CFOs are uniquely placed to help small businesses negotiate alternative funding sources, says Dominic Buch of Caple
Securing funding can be a challenge. From our conversations with finance directors, we know that while they have options for secured funding, options for unsecured lending are limited.
Banks will usually fund an amount that reflects the assets in a business. But if a company has no further assets to offer as collateral, or if the directors do not want to commit
to personal guarantees, banks find it difficult to help.
Financial directors tell us that a funding gap of unsecured loans of between £500,000 and £5 million exists. Too big for peer-to-peer platforms but too small for the banks and debt funds.
In a service-based economy such as the UK, the lack of unsecured lending, based on an understanding of the future cash flows of the business creates an obstacle to growth, and even succession planning.
So, what do we need to do?
Accountants are trusted business advisors to the SME community and especially to the finance director.
The advice and expertise of an accountant or financial advisor is central to a successful SME funding outcome. They assist in navigating a crowded market, structuring the funding solution and preparing financial forecasts and business plans.
What’s more, accountants are well-positioned to advise on the suitability of any proposed lender.
In a world where all credit was provided by high street banks, this was unnecessary. However, with a larger number of non-bank entities now in the market, understanding the quality and reputation of a creditor has never been more important.
As banks retreat from this market, alternative financers are filling the gap. For instance, Caple’s strategic alliance with BNP Paribas Asset Management enables instutional investors to invest directly in unsecured SME loans.
In addition, BNP Paribas Asset Management has the ambition to provide €1 billion in funding across Europe and €400 million in the UK per year through its SME Alternative Financing platform.
Now, through new businesses like Caple, SMEs are able to access long term flexible and unsecured debt finance of between £500,000 and £5 million.
Proving the appetite for this type of debt finance among SMEs, at Caple we have just completed our second deal. We faciliated a £4.25 million unsecured loan to Ralph Coleman International, a retail services business.
This loan follows our first UK deal of £1.5 million with Baltimore Consulting, a specialist recruitment services company based in the West of England, in the summer.
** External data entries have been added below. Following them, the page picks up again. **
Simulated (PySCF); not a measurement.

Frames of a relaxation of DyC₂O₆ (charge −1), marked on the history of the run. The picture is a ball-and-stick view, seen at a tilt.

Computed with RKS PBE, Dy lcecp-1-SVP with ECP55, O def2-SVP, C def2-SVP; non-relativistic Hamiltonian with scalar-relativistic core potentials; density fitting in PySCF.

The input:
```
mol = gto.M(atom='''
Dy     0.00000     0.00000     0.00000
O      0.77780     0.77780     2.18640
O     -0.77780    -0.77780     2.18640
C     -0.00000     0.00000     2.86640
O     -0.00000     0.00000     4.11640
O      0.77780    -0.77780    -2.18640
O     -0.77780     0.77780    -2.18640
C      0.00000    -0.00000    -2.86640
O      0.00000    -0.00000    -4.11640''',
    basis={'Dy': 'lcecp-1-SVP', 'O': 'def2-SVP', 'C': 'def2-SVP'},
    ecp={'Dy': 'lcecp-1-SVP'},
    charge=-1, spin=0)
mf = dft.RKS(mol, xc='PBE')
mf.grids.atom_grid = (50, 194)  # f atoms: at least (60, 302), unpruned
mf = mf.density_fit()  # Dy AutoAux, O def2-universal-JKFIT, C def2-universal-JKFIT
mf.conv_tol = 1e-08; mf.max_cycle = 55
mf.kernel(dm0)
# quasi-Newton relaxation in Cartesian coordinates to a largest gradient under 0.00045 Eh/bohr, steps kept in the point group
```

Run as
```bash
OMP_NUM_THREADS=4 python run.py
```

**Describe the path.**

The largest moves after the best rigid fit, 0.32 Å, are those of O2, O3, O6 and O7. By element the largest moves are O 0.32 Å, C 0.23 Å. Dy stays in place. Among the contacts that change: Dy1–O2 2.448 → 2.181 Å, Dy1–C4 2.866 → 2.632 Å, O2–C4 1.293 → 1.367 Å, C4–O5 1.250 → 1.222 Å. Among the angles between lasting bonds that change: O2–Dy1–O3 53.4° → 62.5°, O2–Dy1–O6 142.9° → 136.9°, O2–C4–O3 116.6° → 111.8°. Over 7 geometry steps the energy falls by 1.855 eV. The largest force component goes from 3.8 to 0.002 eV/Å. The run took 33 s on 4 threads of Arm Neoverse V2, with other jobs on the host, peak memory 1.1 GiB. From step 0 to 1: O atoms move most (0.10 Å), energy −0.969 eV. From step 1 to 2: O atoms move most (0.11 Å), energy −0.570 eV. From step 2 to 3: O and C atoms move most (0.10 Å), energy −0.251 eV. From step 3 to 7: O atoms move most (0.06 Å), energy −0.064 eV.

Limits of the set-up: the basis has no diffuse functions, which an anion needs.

In both deals, accountants and business advisory firms were a key part of the process. Through their expertise and knowledge of their clients, they were able to originate loans and build detailed funding proposals with the FD and wider team.
With new lending models that make the best use of accountants, institutional investors and technology, financial directors can access the funding they need to develop and grow their business.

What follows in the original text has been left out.